Enter Shikari - Cambridge Junction

The St Albans rabble rousers brought their genre bending riot to Cambridge for the first time in four years, as well as their first club tour in just as many.

The last time I saw Enter Shikari was in a rather larger venue, Alexandra Palace, perhaps you’ve heard of it? This time around, however, was a totally different affair as they were in a venue more than 10 times smaller. In what many would say was an impossible feat, Enter Shikari successfully pulled off an arena sized show in a 900 capacity club.

As arguably one of the biggest British rock bands going right now, it’s no surprise that this show sold out just like many of the other shows on their current tour. I feel sorry for anyone who missed out on tickets because it was genuinely one of the best live performances you will ever see from any band of any size in any sized room.
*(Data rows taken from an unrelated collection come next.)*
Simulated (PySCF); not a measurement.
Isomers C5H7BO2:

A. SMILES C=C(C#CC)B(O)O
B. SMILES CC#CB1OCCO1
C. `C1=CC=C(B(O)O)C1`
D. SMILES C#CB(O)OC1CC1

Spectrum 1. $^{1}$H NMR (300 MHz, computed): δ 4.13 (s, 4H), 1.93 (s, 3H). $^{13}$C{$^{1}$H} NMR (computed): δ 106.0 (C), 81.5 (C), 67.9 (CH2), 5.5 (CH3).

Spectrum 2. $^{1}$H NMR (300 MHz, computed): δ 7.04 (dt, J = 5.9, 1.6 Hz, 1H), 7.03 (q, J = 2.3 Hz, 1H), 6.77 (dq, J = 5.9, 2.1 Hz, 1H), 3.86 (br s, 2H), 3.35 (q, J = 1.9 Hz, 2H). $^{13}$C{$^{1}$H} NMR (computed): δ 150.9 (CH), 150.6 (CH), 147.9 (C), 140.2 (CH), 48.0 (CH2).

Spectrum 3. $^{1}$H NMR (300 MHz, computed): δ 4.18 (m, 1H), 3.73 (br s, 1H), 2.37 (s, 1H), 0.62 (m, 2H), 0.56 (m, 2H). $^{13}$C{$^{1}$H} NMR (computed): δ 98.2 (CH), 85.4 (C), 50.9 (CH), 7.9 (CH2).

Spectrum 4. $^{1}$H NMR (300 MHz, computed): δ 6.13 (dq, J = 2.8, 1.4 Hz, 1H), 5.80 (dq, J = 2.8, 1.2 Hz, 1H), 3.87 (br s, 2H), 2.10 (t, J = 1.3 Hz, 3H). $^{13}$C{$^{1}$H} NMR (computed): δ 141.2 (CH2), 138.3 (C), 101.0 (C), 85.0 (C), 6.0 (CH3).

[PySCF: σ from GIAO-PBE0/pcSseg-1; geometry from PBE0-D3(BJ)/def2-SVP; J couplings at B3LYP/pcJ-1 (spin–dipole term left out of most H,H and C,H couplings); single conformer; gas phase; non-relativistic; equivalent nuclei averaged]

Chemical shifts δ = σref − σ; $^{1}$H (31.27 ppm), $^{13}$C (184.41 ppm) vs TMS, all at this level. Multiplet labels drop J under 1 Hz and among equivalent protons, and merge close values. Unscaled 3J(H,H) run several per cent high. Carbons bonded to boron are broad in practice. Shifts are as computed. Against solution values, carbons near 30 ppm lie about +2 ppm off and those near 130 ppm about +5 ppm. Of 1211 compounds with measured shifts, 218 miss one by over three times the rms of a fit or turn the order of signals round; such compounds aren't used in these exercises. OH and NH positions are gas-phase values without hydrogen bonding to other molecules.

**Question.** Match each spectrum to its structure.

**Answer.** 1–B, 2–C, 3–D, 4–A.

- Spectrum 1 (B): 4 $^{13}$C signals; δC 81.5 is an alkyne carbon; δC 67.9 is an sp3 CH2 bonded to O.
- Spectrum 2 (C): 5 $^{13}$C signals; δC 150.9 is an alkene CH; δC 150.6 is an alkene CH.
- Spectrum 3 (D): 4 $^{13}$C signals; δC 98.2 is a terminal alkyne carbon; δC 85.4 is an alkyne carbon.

Kicking off the show were British Post-Rock up and comers Black Peaks; as one of the few people in attendance that was a fan of theirs, they brought a heap of unfortunately unreciprocated energy and more riffs than you fit on CD. A fantastic start to the show, I highly recommend everyone checks out their new album ‘All That Divides’.

Next up were Palaye Royale, an avant-garde rock n roll band. They had all the charisma and the songs to back it up as well as being the main draw of the night for a handful of fans. If you’re a fan of Las Vegas style rock n roll, these guys might be for you.

Just like the last time I saw Enter Shikari, the show was kicked off with ‘The Sights’ from their most recent and more pop orientated album ‘The Spark’. What came next however was a blistering 25 song set of older songs that saw the crowd turn into non stop mosh pit. Deep cuts such as ‘Step Up’ and ‘Gap In The Fence’ were great surprises intended as a celebration of the 10th Anniversary of their album ‘Common Dreads’ as well as my personal favourite song ‘Slipshod’ which details a bad experience at a restaurant very explicitly. A drum n bass remix of ‘Anaesthetist’ brought another level of hysteria to the show as well as a cover of ‘Insomnia’ by Faithless. I wondered to myself if the staff at the junction were familiar with Enter Shikari because if they weren’t I imagine they were very confused by the multitude of genres on display during this set.

The stage production on this tour was second to none, very few bands would bring a production of this level to such small venues. Enter Shikari have never been a band to do half measures in their live shows and this show was no exception. There were confetti cannons, lasers and strobe lighting aplenty tonight, with so much going on this was a very tough show to photograph but then again I didn’t want to take my eyes away for one second for fear of missing yet another twist in the show.

With most bands, to see a show like this you’d be headed off to Wembley Arena on the train with a ticket costing £50 for the gig. With Enter Shikari you’re walking to your local venue and getting a show of the same, if not better, calibre for half the price.